The art of copy & paste in programming

Code structures help fit code into your head

Every programming course starts with showing a “hello world”, moves on to computations, I/O, control structures, data structures and code structures. The necessity for data and code structures doesn’t become obvious until one has written a larger programme. Until then (and often even then) it feels like a necessary evil, a bureaucratic impediment, one we take for the team so that a programme can be read and understood by those who’ll grade our assignment or inherit our project as we move on to new adventures.

In my early programming days I resisted code structures and wrote “code blankets” (σεντόνια for my fellow Greek alumni) which not only made it difficult to pass programmes on to other people, but I soon found out that the lack of structure didn’t help understanding a programme’s intention I had written myself a few weeks earlier. The point being: I didn’t suffer from the effects of bad coding practices because I was coding for my own learning experience and the fun that came with it; other people’s opinions and needs were not a priority at that time.

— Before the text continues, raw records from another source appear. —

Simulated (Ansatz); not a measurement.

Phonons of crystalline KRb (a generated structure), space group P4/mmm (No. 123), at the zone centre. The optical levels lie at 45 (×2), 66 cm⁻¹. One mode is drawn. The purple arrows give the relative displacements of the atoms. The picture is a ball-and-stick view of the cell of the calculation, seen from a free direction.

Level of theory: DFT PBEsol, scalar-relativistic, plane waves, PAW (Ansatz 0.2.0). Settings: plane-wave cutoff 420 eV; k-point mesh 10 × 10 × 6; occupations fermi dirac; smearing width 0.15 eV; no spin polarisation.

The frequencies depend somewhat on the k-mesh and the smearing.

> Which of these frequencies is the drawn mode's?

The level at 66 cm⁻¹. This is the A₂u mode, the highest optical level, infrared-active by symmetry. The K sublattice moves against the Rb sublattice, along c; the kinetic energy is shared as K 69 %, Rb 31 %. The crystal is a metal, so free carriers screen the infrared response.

Code structure conveys intention, not function

Fast forward to adulthood and pay-the-rent needs; intention conveyance and code maintainability have become major concerns in the open source community and our professional lives, so much that they outweigh by far the functional correctness of a programme: in modern economy of scale it is more important that a programme is easily read, corrected and executed by somebody else than being functionally correct but unmaintainable.

For a while I had a personal rule of moving code into a function or class when the functionality was used at least twice in the programme and the resulting total line count wouldn’t exceed the original count. But because code reusability is only one of many concerns alongside implicit code documentation, I soon moved on to grouping code into functions and classes whenever they clearly delineated functional scope.

Why is it so hard to structure code? Because structure is an up-front effort that documents functionality but doesn’t contribute functionality further delaying a working result. Structure pays off only in the long run when the size of a code base requires collaboration or when it would overtax the short-term memory of the main contributor.

Let’s look at this simple programme for calculating the consumer end price (base price + VAT):

function main()
    const vat = 0.21;
    print("Base price:")
    var base_price = read(stdin)
    var consumer_price = vat * base_price
    print("Consumer price: "+consumer_price)
end

and here’s a structured (and slightly over-engineered) version:

class VatCalculatorApp{

var console = getConsole()

function getConsole()
   return new TerminalConsole()
// was: return new NetworkConsole("localhost",8080)
end


function getConfiguration()
   return System.readConfiguration("vatcalculator.ini")
end


function getVat()
    getConfiguration().getProperty("vat")
end


function computeVat(basePrice)
   return basePrice * getVat()
end


function askForBasePrice()
   console.print("Enter base price:")
   return console.read()
end


function showConsumerPrice(consumer_price)
   console.print("Consumer price: "+consumer_price)
end


function main()
   var base_price = askForBasePrice()
   var consumer_price = computeVat(base_price)
   showConsumerPrice(consumer_price)
end
}

That’s quite a lot of code for a simple thing, but it adds a few more features: the VAT is configurable and I/O can be flexibly routed over a local terminal or a network socket. By packaging reusable functions into classes or other code packages such as DLLs or JAR files, code can be reused not only in multiple places in a programme, but it can be shared among multiple programmes.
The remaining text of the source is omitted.